By Steve Ranger, 13 August 2007 17:02
NEWS
A deluge of emails constantly interrupting work is stressing out modern employees, who become tired, frustrated and unproductive as they attempt to keep up with the barrage of messages.
One in three workers feels stressed by the number of emails they get and the obligation to respond - although a chilled-out 38 per cent said they do not reply to email until a day or even a week after receiving it.
The research, carried out by Dr Karen Renaud from the University of Glasgow's Computing Science department, psychologist Judith Ramsay of Paisley University and statistician Mario Hair, quizzed 177 people to see how they deal with emails received at work.
It found that employees working on a computer typically switch applications to view their emails as many as 30 or 40 times per hour, for anything from a few seconds to a minute.

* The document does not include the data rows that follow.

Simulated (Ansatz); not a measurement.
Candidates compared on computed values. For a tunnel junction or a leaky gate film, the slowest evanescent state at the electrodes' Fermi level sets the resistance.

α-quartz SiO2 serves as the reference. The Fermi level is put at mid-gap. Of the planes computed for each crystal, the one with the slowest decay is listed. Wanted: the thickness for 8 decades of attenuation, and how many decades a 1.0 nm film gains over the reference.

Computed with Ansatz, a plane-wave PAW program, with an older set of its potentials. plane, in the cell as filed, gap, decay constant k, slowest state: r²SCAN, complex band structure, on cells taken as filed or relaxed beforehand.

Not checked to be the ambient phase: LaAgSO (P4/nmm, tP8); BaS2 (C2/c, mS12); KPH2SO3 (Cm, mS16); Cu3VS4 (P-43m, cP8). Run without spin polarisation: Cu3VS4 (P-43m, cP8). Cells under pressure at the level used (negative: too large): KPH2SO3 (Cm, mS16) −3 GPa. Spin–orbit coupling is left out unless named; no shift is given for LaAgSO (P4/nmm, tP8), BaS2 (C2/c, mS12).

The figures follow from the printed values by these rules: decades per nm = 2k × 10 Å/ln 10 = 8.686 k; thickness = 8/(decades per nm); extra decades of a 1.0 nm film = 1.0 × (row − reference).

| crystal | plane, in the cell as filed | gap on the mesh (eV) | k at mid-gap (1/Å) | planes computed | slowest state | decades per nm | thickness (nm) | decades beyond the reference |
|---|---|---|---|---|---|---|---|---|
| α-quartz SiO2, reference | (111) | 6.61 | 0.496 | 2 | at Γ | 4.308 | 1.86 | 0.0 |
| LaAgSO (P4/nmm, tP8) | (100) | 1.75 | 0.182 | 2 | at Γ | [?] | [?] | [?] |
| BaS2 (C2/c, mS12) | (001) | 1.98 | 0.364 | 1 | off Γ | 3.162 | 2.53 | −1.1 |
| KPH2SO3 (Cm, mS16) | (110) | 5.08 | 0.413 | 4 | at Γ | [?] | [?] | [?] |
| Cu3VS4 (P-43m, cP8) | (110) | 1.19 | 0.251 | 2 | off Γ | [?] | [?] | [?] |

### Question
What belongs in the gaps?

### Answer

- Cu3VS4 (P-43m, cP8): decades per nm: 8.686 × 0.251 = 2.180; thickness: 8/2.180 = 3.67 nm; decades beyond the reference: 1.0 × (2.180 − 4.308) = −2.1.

While half of the participants said they check their email more than once per hour, and 35 per cent said they check every 15 minutes, monitoring software installed on their machines for the experiment showed they check email more often.
Dr Renaud said in a statement: "Email is the thing that now causes us the most problems in our working lives. It's an amazing tool but it's got out of hand. Email harries you."
She added: "The more distracted you are by distractions, including email, then you are going to be more tired and less productive."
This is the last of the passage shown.